Control of Microrobots with Reinforcement Learning under On-Device Compute Constraints

An important function of autonomous microrobots is the ability to perform robust movement over terrain. This paper explores an edge ML approach to microrobot locomotion, allowing for on-device, lower latency control under compute, memory, and power constraints. This paper explores the locomotion of a sub-centimeter quadrupedal microrobot via reinforcement learning (RL) and deploys the resulting controller on an ultra-small system-on-chip (SoC), SC$μ$M-3C, featuring an ARM Cortex-M0 microcontroller running at 5 MHz. We train a compact FP32 multilayer perceptron (MLP) policy with two hidden layers ($[128, 64]$) in a massively parallel GPU simulation and enhance robustness by utilizing domain randomization over simulation parameters. We then study integer (Int8) quantization (per-tensor and per-feature) to allow for higher inference update rates on our resource-limited hardware, and we connect hardware power budgets to achievable update frequency via a cycles-per-update model for inference on our Cortex-M0. We propose a resource-aware gait scheduling viewpoint: given a device power budget, we can select the gait mode (trot/intermediate/gallop) that maximizes expected RL reward at a corresponding feasible update frequency. Finally, we deploy our MLP policy on a real-world large-scale robot on uneven terrain, qualitatively noting that domain-randomized training can improve out-of-distribution stability. We do not claim real-world large-robot empirical zero-shot transfer in this work.

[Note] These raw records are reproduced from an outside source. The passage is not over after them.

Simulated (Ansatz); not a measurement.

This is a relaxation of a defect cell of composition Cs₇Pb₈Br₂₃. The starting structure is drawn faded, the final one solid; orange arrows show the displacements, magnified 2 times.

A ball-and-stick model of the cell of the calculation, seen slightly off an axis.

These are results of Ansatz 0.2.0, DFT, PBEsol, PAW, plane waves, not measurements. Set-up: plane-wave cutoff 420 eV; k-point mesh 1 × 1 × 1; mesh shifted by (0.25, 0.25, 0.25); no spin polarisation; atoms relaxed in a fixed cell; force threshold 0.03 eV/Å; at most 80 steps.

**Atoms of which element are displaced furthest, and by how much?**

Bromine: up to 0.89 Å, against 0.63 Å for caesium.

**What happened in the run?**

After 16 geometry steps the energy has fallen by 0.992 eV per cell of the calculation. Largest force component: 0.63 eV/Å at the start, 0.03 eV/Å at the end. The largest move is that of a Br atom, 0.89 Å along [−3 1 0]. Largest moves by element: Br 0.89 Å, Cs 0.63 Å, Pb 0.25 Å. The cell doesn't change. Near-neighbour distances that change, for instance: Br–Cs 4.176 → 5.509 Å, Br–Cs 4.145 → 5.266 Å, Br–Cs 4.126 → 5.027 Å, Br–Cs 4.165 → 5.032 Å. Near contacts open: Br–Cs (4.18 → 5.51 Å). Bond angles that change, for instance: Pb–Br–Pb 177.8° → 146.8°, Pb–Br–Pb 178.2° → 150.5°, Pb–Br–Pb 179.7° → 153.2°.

翻译：自主微型机器人的一项重要功能是能够在复杂地形上实现鲁棒运动。本文探索了一种用于微型机器人运动的边缘机器学习方法，该方法能够在计算、内存和功耗约束下实现设备端低延迟控制。本文通过强化学习研究了一款亚厘米级四足微型机器人的运动控制，并将训练得到的控制器部署在超小型系统级芯片SC$μ$M-3C上，该芯片搭载运行频率为5 MHz的ARM Cortex-M0微控制器。我们在大规模并行GPU仿真环境中训练了一个紧凑的FP32多层感知机策略网络（包含两个隐藏层$[128, 64]$），并通过仿真参数域随机化技术增强系统的鲁棒性。随后，我们研究了整数（Int8）量化方法（包括张量级和特征级量化），以在资源受限的硬件上实现更高的推理更新频率，并通过针对Cortex-M0处理器建立的"每次更新周期数"推理模型，建立了硬件功耗预算与可达更新频率之间的关联。我们提出了一种资源感知的步态调度视角：在给定设备功耗预算的条件下，可以选择能够在相应可行更新频率下最大化强化学习预期奖励的步态模式（小跑/过渡步态/疾驰）。最后，我们将训练好的多层感知机策略部署于真实世界的大型机器人上，在非平整地形中进行测试，定性指出域随机化训练能够提升分布外场景的稳定性。需要说明的是，本研究并未宣称实现了真实世界大型机器人的经验性零样本迁移。